Someone on the radio back home says a bike lane is only a bike lane if an eight year old can use it.  Probably true.  It would be hard to move through this city and not see a six your old pedaling along at some time or another.  Which means that this place is a few light years ahead of the states.

Tourists rent bikes here.  Outsiders pay to do it.  The commute is fun.  But America is anti-bike.  This is not smart.

On top of the biking, there are trams, cars, sidewalks, buses, and a subway all sort of going the same places.  When it comes to getting licensees or fighting through rules, redundancy blows.  But when it comes to services like transport, redundancy is much better than efficiency.  At home, efficiency is getting in the way of freedom.  It's efficient to only have one way to get to work until that way gets jammed up.  The 8:55 train may be great, but not if your kid needs an extra five minutes of your time or you misplace your keys.  That kind of thing is rarely a crises here and while you do see people hurrying, you rarely see them in a rush because getting pretty much anywhere pretty much any time is pretty do-able.  It's a kind of freedom too many at home refuse to imagine.

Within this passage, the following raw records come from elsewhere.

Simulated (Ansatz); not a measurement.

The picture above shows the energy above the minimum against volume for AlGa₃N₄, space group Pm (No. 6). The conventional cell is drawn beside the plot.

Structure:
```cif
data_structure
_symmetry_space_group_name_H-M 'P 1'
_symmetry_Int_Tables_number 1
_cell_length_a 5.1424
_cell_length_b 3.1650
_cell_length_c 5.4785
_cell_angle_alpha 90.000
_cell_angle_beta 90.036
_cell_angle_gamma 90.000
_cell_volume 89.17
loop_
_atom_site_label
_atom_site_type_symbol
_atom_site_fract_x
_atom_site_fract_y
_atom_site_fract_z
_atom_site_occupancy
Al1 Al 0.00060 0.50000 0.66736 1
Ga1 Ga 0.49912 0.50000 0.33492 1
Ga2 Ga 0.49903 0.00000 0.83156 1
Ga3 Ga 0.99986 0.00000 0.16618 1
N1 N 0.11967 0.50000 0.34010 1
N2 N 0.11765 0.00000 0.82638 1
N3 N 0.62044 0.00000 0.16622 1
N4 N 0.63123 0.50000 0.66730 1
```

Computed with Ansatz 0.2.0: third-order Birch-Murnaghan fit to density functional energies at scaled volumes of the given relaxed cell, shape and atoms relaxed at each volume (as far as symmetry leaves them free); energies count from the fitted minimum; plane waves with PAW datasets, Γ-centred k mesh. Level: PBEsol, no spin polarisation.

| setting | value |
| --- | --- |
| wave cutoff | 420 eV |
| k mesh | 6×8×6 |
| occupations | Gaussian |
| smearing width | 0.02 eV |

And all the ways of getting around mean that in the location, location, location dictum of business, no place is too terrible to set up shop.  Small businesses can always count on some good local trafic.

Yes, big multi-nationals are here, but these are kept outside the city ring. And yes, places selling fast food and its ilk are perfectly accessible, but the city does not feel corporate owned in part because you see so many people, rather than just so many cars, moving through it. It does not make you a commie, it makes you feel as though you won it, your city. 

Quick: count the number of times you exchanged money for goods today?  How many of them were with the boss of the place that sells the goods?  Or someone who knows the boss well?  The percentage is far higher here.

Getting F's is good.  Only fifty percent of all trips here are done on
back, so that's an F in any school.  But it does mean that the trams and
roads and platforms are all a little less busy than they would
otherwise be.

Picking the right tool, even if it means going backwards technologically is O.K.  A chainsaw is great, maybe, but not for making a piece of decent furniture or spreading butter.  Over small distance, bikes are better individual people movers than cars and that is always going to be true, so it might be time to accept the future that includes them.

You can say this is a vacationer talking, but the transportation in Amsterdam is just a whole lot better than in American cities.  It is a fact.  For locals it may be a sign too big to see, those at home should not fear seeing it.